04/17/2018
When Alyce Weeks Gordon Patrick gave the founding collection to create the memorial gallery at the Blount-Bridgers House, her vision of cultivating a love of the arts in our community is further demonstrated below. The following was written by Paul Nagano, a former student of Hobson Pittman and well known artist living in Hawaii and the photograph is of a recent gift to the memorial gallery commissioned by another student of Hobson's and created by Mr. Nagano.
LOOKING BACK, LOOKING FORWARD
In 2009 I received an unusual commission from an admirer of an extraordinary teacher at the Pennsylvania Academy of the Fine Arts in Philadelphia, which I attended from 1963 to 1967. His name was Hobson Pittman, and this admirer of "his wonderful skills as a teacher" wanted a kind of memento of him.
As a teacher of painting, his special abilities were on full display once a week, when any student at the school could bring in to the auditorium a work they wanted him to look at and 'critique'. There was always a long sign-up list, and one's work would be discussed before an audience of students -- whoever wanted to look and learn from his commentary on the works.

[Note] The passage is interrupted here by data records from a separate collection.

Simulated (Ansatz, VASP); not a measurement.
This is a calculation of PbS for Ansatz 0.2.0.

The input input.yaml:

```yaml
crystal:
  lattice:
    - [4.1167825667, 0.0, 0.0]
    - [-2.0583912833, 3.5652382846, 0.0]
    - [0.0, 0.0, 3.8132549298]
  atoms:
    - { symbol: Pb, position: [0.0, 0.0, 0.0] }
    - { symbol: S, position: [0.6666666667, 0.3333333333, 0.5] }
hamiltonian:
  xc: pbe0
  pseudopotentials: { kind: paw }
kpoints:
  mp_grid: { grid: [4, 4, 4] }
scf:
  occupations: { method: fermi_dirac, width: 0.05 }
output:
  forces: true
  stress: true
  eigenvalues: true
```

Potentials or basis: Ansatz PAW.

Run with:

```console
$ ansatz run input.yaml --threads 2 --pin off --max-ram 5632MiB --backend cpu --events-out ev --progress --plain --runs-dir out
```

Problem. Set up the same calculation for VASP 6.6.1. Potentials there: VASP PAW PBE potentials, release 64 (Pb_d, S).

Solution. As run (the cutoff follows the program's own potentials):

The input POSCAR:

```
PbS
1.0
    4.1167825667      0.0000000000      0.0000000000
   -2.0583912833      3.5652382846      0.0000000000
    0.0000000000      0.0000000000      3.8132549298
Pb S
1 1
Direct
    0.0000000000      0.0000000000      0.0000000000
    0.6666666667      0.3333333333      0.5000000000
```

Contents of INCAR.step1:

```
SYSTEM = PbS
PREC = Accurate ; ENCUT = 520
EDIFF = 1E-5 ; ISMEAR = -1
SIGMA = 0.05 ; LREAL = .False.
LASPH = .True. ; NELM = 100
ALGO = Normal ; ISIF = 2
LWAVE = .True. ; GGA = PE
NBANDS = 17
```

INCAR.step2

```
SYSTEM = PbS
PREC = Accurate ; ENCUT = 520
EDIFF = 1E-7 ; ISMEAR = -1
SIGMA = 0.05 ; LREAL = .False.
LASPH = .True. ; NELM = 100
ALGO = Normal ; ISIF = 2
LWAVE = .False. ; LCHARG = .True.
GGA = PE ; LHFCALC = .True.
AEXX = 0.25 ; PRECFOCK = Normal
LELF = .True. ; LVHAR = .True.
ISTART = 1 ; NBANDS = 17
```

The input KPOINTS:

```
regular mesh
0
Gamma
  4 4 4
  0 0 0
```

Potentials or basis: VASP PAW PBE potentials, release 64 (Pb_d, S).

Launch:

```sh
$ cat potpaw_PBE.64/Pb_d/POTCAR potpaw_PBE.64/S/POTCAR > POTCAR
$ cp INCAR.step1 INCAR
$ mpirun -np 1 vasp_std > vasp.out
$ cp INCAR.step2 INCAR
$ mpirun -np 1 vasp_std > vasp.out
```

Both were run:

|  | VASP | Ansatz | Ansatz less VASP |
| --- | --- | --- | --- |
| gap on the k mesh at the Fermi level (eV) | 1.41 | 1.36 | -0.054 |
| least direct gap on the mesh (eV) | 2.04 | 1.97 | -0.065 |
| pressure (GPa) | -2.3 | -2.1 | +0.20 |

He was a favorite teacher of many of the students not only for his astute comments, but for his wide knowledge of the arts (not just painting and sculpture, but music, theatre, opera, even dance.) Hobson (we called him that amongst ourselves, though he was Mr. Pittman to his face) was a southern gentleman from Tarboro, NC, though he was by then a long-time resident of Bryn Mawr, just outside Philadelphia, where he lived in a genteel home with gardens.
Hobson died a few years after I graduated from The Pennsylvania Academy, and some years later, a museum dedicated to his works and collections opened in Tarboro under the Blount-Bridgers House Foundation, the second floor of which became the Hobson Pittman Memorial Gallery.
On April 28, there will be a celebration of the museum with a Gala, called Alyce's Gift 2018. For that occasion, the owner of my painting has donated it to the Museum. It's titled: "Apotheosis of Hobson Pittman", and in my interpretation it is a fond memoir of the teacher whose influence was greatly felt by me and others at the art school where I had my beginnings as a picture maker.